Reviewable status: 1 of 14 files reviewed, 11 unresolved discussions (waiting on @erikgrinaker, @jbowens, and @sumeerbhola)


sstable/suffix_rewriter.go, line 20 at r21 (raw file):

Previously, jbowens (Jackson Owens) wrote…

-- the an sstable to out containing the sstable in

looks like some of this comment got mangled

Reworked it entirely, to remove the whole this-impl-that-impl thing.

This adds a function to the sstable package that can replace some suffix
with another suffix from every key in an sstable, assuming enforcing
that the sstable consists of only Sets.

If the replacement is passed a filter policy, rather than build new
filters, the filter blocks from the original sstable are copied over,
but only after checking that it used the same filter policy and the same
splitter, and that that splitter splits the same length that as is being
replaced i.e. that the pre-replacement filter remains valid
post-replacement.

Data blocks are rewritten in parallel. This informs a few choices in how
it does so: rewritten keys are not passed to `addPoint`, but rather are
directly handed to a worker-local blockWriter. Finished blocks are not
immediately flushed to the output or added to the index, but rather are
added to a buffer, which is then iterated and flushed at the end.

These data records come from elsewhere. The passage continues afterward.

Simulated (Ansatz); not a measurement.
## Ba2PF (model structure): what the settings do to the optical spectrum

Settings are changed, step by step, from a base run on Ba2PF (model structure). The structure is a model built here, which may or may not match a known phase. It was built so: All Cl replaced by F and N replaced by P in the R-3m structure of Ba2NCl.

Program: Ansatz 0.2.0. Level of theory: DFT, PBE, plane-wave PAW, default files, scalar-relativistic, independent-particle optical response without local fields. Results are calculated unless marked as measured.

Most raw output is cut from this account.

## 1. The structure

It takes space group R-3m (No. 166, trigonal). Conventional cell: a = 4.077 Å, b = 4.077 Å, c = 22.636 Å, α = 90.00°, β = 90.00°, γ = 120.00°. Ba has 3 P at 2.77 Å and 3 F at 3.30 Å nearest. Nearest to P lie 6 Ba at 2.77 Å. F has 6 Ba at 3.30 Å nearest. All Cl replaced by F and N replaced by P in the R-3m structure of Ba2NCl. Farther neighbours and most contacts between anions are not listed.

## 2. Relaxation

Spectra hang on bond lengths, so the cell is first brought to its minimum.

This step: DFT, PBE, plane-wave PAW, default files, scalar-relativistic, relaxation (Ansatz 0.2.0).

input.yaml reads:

A significant implication of not passing each key to `addPoint` is that
individual KVs are not passed to the table and block property collectors
during rewriting. Instead, when flushing the finished blocks, each table
collector is passed just the first key of the table and each block prop
collector is passed the first key of each block. For the collectors that
CockroachDB uses, to which only the timestamp key suffix is relevant,
this approach may be sufficient, as during replacement all keys in all
blocks have the same suffix. However extending the collector API could
allow this to be more general, e.g. either by making a separate API for
this approach, like AddOneKeyForBlock, or by making the collectors able
to collect and aggregate partial results, so each rewriter could have a
local partial collector and then merge their results. However as the
simple approach of just passing one key per block to the existing API
appears sufficient for CockroachDB, this is left for later exploration.

Benchmarking this implementation compared to simply opening a writer and
feeding each key from a reader to it shows modest gains even without the
addition of concurrency, just from skipping rebuilding filters and props
from every key, with a 12M SST rewriting at about 33% faster. With the
addition of concurrency=8, this jumps to about a 7.5x speedup over the
naive read/write iteration, of 5x over concurrency=1.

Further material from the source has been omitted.